To Market, to Market to Buy a Fat Pig

If you want to buy a feeder pig to barbecue, here’s my advice, based on hard-earned experience. Call up Triad Meat, 275-5671, a day in advance, and buy one of their 100-pound pigs for $169.

Here’s what not to do:

• Don’t drive all the way to Snow Camp—even though the day is balmy and the road winds through some of the state’s lushest farmland—just because the reedy voice of the man on the phone reminds you so much of your grandaddy you’d drive even further to meet him.
• Don’t stand around and make good friends with the whole family who’s sitting on the front porch, even before young Andy rides up on his ATV. As soon as Andy starts hollering “Piggy, piggy, piggy,” Easter lunch comes running up to the fence. Do take a good look; yes, the pig is real frisky, not too fat and not too lean, and has been cut, though he does look a little bit muddy.
• Don’t, once you’ve decided the pig is up to snuff, let grandaddy take you to meet the breeding stock, Poppa boar and Momma sow.
• Don’t solicit a lot of advice from people in the know over the Internet on the kind of pig to get and then find out the breeders are a mix of Tamworth (“You can see it in the boar, red with some white. They tend to be on the fat side.”) with some Poland-China (“That’s the spots.”) along with a little Landraiser (“That’s like a pink pig like you see in the movies.”) and some Hampshire on side (“See them spots underneath.”)
• Don’t take your wife with you because she’s going to fall in love with the little piggies that sneak up behind you and try to eat your shoes and like to have their bellies rubbed but don’t want you to rub their ears. (And do consider what your shoes will smell like for the next two weeks.)
• Don’t let your wife go up on the front porch and get to talking about dumplings and gravy and write a check before you find out that Andy doesn’t want to slaughter and dress the pig because someone told him the city people at the party are going sue him for $10,000 in damages and his ATV if they get sick.
• Don’t drive away without thinking about how on earth you’re going to get a live and kicking pig into the back of your Jeep (Forget Anne letting me use her CRV) and to the slaughter house, which is not what it’s called anymore, anyhow.
• Don’t try talking custom-meat-processing plants into taking and dressing a pig that’s been shot. They “don’t want no dead pigs.”
• Don’t think, once you find out how tricky the processing part of the equation is going to be, that maybe that check your wife wrote hasn’t been cashed yet. Country people know to take a check to the bank before the ink dries.
• Don’t try to back out of the deal. A man’s word is a man’s word and if you’ve bought a pig, it’s your pig. Deal with it.
• Don’t be surprised when Andy and his grandaddy offer to somehow get the pig to Matkin’s (“We got a rotweiler dog cage.”), so all you have to do is show up when you’re ready for the pig and pick it up.
BTW, I’m renting a 6-foot-long, pull-behind cooker from Hauser Rental. Maybe the neighbor who called the fire department on me last time I used a barbecue pit in the backyard (even though it was legal) doesn’t call them again.

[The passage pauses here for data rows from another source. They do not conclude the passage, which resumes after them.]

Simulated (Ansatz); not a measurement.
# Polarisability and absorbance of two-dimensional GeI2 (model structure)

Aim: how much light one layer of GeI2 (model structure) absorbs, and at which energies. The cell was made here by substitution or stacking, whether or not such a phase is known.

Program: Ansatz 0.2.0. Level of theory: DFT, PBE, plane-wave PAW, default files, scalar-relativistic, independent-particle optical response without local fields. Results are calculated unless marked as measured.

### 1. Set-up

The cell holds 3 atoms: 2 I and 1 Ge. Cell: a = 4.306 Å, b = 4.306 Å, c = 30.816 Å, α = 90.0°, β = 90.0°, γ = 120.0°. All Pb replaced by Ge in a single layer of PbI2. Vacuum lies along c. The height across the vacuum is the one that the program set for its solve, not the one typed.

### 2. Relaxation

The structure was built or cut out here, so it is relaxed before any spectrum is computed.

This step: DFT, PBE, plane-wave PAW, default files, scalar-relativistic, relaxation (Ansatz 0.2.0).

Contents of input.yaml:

4 Responses to “To Market, to Market to Buy a Fat Pig”

  1. anabailey Says:

    So after browsing through some images of whole roasted pigs, I’ve decided that it would look really gross and probably put everybody’s stomach off to roast it and leave it all flat and squashed, like this:

    I mean, looking at that pig just depresses me. I somehow get to thinking that that’s how things have always been, for him. low-down and kind of… squashed. and, you know, chopped in half, which is kind of unpleasant.

    And from looking at pictures, I’ve also decided that the less disfigured the pig’s body looks, the stronger the impression is that pigs were kinds of, like, born to be like this, and pig life is just a intermediate stage that comes before a pig attains ideal embodiment of it’s own platonic pig form.

    So I’ll cook a whole lot of vegetables and stuff if you’ll make sure we can arrange the roasted pig bits around the veggies and stuffing without ending up with a ‘cuevalanche on mt. taters. I’m real excited. (So excited I’m slipping in and out of pseudo-southern dialect)

  2. scott sapp Says:

    so now you are looking at approx 60 lbs of pork, that will handily feed 175 of your closest friends and neighbors, assuming that you;ve still got some speakiing to you after the last cookout experience. chon do wit all dat meat bouy?

    • dclaud Says:

      Help me out here, Y’all, because this is something I’ve been worrying about. Assuming that the pig weighs about 90 pounds or maybe even 100 by Easter Thursday, can I expect 60 pounds of edible meat? And if I do have 60 pounds of meat, how much will people eat? A third of a pound? A half a pound? A pound? Anne is thinking about getting extra ribs and chicken because she doesn’t think we’re going to have enough pig. You’ve done this before, Scott, and I expect people in Georgia eat about as much barbecue as people in the Carolinas. Whatayathink?
      I’m sending leftovers to my father in law and sister in law in the Low Country with Sarah when she goes down there. I’m worried they’re only going to have bones to suck.

  3. Alicia Says:

    Hey David,
    The Bosnian folks who used to buy goats and lambs from my dad would just throw them (alive and very pissed off) into the trunk of their car, after my dad started telling them it’d cost them 20 bucks extra for us to clean up the guts if they killed on-site.
    I don’t really recommend that method of transport, though.